Oct 26, 2012 - By Christina George, Staff WriterThe Fremont County Commission agreed unanimously to lift the fire ban that has been in place since the first week of July.
In a letter to commissioners, Fremont County fire warden Craig Haslam said he believed it would be appropriate to suspend fire restrictions in the county because of the time of year, current fuel conditions and recent moisture.
"I feel that the Fire Restrictions helped to alleviate the fire danger in Fremont County this year," Haslam said in his letter, dated Oct. 17. "Due to the heightened awareness level of the residents of Fremont County and their adherence to the fire ban we were fortunate to not have had a worse fire season than the one that we experienced."
"I would concur," commissioner Travis Becker said regarding no longer needing the restrictions.
Commissioner Keja Whiteman asked that the Bureau of Indian Affairs be notified about Fremont County lifting its ban to assure there would be no confusion about fire restrictions still in effect on the Wind River Indian Reservation.
Restrictions on the reservation will remain in place through Dec. 31 or until conditions improve.
Commission chairman Doug Thompson agreed with Whiteman, adding that municipalities will also be informed about the county's restrictions being terminated.
In his letter Haslam also thanked commissioners for their assistance in enforcing the restrictions.
Fire bans were implemented statewide during the summer months because of the extreme drought conditions. Recently, state officials declared this year's wildfire season one of the worst in the Cowboy State's history after more than 14,000 fires scorched more than half a million acres.
The Alpine Lake Fire on the reservation was among the largest fires in the state this season having burned more than 46,000 acres.
Fire bans were first implemented locally on the reservation in late June. Fremont County officials followed suit, executing restrictions a few days later after commissioners made an emergency vote by telephone.
Commissioners cited "an extreme danger of fire" as the need to restrict usage.

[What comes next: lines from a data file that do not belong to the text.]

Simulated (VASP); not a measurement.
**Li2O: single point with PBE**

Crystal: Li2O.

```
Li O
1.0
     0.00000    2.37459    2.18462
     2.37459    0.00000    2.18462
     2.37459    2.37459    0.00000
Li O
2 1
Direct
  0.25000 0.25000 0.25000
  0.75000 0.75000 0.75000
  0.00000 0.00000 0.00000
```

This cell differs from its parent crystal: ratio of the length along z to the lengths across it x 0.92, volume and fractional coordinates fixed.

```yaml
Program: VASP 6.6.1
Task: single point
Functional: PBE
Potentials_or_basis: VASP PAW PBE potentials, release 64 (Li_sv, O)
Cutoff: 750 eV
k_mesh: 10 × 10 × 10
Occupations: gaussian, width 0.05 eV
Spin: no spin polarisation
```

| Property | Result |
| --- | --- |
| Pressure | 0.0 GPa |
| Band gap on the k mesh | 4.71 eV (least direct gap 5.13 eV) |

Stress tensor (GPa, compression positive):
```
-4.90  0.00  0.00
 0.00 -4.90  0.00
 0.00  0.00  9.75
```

Get your copy of The Ranger online, every day! If you are a current print subscriber and want to also access dailyranger.com online (there is nothing more to purchase) including being able to download The Mining and Energy Edition, click here. Looking to start a new online subscription to dailyranger.com (even if it is for just one day)? Access our secure SSL encrypted server and start your subscription now by clicking here.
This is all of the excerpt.